Culture Audience: “The Blackening” will appeal primarily to people who want to watch a frequently boring comedy full of racist jokes that are corny and stupid.

Yvonne Orji and Jay Pharaoh in “The Blackening” (Photo by Glen Wilson/Lionsgate)

“The Blackening” tries very hard to combine the parody of “Scary Movie” and the social commentary of “Get Out,” but the results are mostly cringeworthy, unimaginative and not very funny. The ending of the movie also drags and has no suspense. Worst of all, the so-called “jokes” sound like they would’ve been rejected from a Wayans Brothers movie in the 1990s. “The Blackening” filmmakers tried to make this dreadfully empty movie look more “modern” by adding in some social media references as part of the plot, but it’s all just a smokescreen for this disappointingly lackluster and stale film. “The Blackening” had its world premiere at the 2022 Toronto International Film Festival and its U.S. premiere at the 2023 Tribeca Festival.

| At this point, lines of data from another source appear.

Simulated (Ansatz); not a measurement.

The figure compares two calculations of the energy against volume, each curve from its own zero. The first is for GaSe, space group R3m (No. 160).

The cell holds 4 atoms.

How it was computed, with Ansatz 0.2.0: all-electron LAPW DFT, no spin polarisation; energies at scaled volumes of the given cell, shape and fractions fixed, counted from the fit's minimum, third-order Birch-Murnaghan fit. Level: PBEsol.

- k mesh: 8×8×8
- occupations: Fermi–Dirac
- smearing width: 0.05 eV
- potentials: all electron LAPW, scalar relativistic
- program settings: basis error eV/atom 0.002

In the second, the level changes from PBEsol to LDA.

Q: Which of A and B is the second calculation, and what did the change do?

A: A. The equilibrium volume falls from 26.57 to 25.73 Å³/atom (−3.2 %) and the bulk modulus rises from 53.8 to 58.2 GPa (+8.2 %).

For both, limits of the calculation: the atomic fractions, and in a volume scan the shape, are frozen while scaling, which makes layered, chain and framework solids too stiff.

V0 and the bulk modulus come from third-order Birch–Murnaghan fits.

Directed by Tim Story, “The Blackening” was written by Tracy Oliver and Dewayne Perkins, who is one of the co-stars of the film. It should come as no surprise that Perkins wrote the most well-rounded and most believable character for himself in the movie. All of the other characters in “The Blackening” are hollow stereotypes. And that might be acceptable if most of the scenes “The Blackening” were genuinely funny.

Unfortunately, the movie is just one flat soundbite after another, which usually has one of these three themes: (1) the characters comment on or react to white supremacist racism; (2) the African American characters try to prove who’s the most “authentic” in being black; (3) relationship tensions involving mistrust.

“The Blackening” (which was filmed on location in the Los Angeles area) focuses on nine African American friends who have gathered for a getaway at an Airbnb rental house in a remote wooded area for Juneteenth weekend. Morgan (played by Yvonne Orji) and Shawn (played by Jay Pharoah) have arrived ahead of their friends at this house. Inside the house, Morgan and Shawn find an unusual-looking board game called The Blackening that has a racially offensive Sambo face at the center of the board.

Morgan and Shawn start playing the game when the Sambo face begins talking and says that they have to answer trivia questions about black people in history and pop culture. If Morgan and Shawn get any of the answers wrong, then they will die. The Sambo face starts cackling menacingly. None of it is really scary, of course, and the board game looks completely phony and amateurish, like an art project that a child could have made.

An example of a trivia question that Morgan and Shawn get is to name a black character from a horror movie who didn’t die first in the movie. It’s “The Blackening’s” way of poking fun at the cliché that the first person to die in a horror movie is a black person. “The Blackening” over-uses this “joke” to the point where it becomes obvious that the writers ran out of ideas. At any rate, something bad happens to Morgan and Shawn. Morgan and Shawn have gone missing by the time the other seven people arrive at the house.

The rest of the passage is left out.